The Whole of It

We live in a world governed by complex systems — from organisations to computers to the human brain. And in that world, it is easy to feel like we are stumbling around in the dark: being affected by systems we cannot fully grasp, and cannot fully control. For Wilson Miner, a San Francisco-based digital designer, it’s about accepting the complexity, realising that we can never control each part, and making our impact on small parts of these systems.

Miner, who currently works at The California Sunday Magazine, and previously at Apple, Facebook and Rdio, talks to me about leaving a legacy, the role of the ego in design, and the importance of consumption.

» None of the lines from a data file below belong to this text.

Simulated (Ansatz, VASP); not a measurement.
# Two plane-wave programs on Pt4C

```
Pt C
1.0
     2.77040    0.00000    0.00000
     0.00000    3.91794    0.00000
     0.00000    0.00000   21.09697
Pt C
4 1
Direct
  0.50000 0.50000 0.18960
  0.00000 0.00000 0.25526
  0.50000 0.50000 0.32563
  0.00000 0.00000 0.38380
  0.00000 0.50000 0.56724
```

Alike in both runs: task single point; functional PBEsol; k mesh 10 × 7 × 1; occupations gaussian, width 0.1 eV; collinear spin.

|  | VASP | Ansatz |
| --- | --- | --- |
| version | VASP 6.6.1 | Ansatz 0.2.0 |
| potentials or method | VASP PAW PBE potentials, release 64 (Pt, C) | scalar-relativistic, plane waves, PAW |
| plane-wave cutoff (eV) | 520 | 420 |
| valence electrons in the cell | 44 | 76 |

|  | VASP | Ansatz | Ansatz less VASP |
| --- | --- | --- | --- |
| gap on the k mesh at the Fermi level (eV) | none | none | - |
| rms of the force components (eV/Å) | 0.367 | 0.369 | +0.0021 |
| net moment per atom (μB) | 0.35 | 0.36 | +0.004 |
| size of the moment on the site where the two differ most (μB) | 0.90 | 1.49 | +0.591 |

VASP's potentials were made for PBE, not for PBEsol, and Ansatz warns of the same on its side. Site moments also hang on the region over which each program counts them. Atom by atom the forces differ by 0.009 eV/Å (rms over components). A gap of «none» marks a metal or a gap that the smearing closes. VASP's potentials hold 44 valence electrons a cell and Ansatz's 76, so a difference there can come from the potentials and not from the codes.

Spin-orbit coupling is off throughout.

You’ve described growing up in your house as like living in a museum — you were surrounded by collections of things. How was creativity cultivated in you as a child?

My dad was a historian and an author — he wrote non-fiction history books. He wasn’t, like, writing fantasy novels, or painting, but certainly, creative output was a part of my life growing up. I saw how it worked, but I also saw how difficult it was — the dedication and diligence it required of him.

From a young age, music was also a big part of my upbringing. It was something my parents really valued, and something that was instilled in me early on. I think I first asked for a violin when I was three — it took them a while to be convinced that it was something worth investing in for me, and not just something that I’d do for a bit and get bored of. Eventually they did sign me up for lessons though, and I played the violin for most of my childhood. So I think I’ve always had that background of practice. Not necessarily of creative output — that came later — but just the discipline of learning to play music that was foundational in developing how I work today.

In what ways?

I’ve always worked relatively independently, even when I’m working in teams. I’m often starting projects on my own, or developing things on my own. I think that’s a model of working that came from playing music. There’s a very personal discipline to developing your performance and skill in music. Even if you play with an ensemble, a lot of the work is done alone, before you come together and perform as a group. I think that’s affected how I approach work these days.

And now that you’re a parent, how are you cultivating creativity within your own family?

I think that’s something that we’re still figuring out as parents. It’s so amazing as a parent to watch him develop — to watch these tiny babies grow and establish their own interests. I’m often left wondering where the interests came from — what did this tiny creature see in the world that made them like this particular thing? Is that thing now going to be a part of them for their whole lifetime?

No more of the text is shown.